I am using two VESC6 units; each communicating via UART with its own serial port to a custom microcontroller setup of mine. (two VESCs hooked up to UART 5 and 6 on my controller)

Before using this UART communication I was using PPM + CAN to send these commands. Everything worked amazing besides the fact that I need to control these motors separately. When I switched to UART, Everything works great at low speeds. As soon as I try to accelerate heavily in the slightest bit it starts cutting out every 10-100 milliseconds.

I have tried disabling and unplugging one controller and then the other from the UART port on the VESC to see if there was some sort of ground loop or if maybe it was only one controller causing issues. Problem is still there.

I have checked the VESC fault codes: nothing reported.

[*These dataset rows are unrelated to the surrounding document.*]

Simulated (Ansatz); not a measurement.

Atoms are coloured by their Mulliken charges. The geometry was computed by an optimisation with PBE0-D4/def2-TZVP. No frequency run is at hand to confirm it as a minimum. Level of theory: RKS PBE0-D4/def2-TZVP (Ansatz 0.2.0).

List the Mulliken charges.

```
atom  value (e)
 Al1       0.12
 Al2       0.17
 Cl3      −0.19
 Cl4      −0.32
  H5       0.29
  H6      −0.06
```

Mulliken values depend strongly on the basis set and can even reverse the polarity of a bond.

I am about to slow down the transmission speed of UART.... but its already way slower than I would assume the VESC can handle thanks to the tiny packet size. It sends every 100ms. I also would assume this would be an absolute; it would work or it would not like the previous motor controller I was using that used a much larger packet and a slower processor. (I am using the same sending frequency as this controller)

I made sure the set_current is not higher than 60 or -40; the values chosen by default for the VESC when being setup. I also would assume that since I have not changed these current values or any settings at all on the VESC since using PPM that this could possibly not be the issue either.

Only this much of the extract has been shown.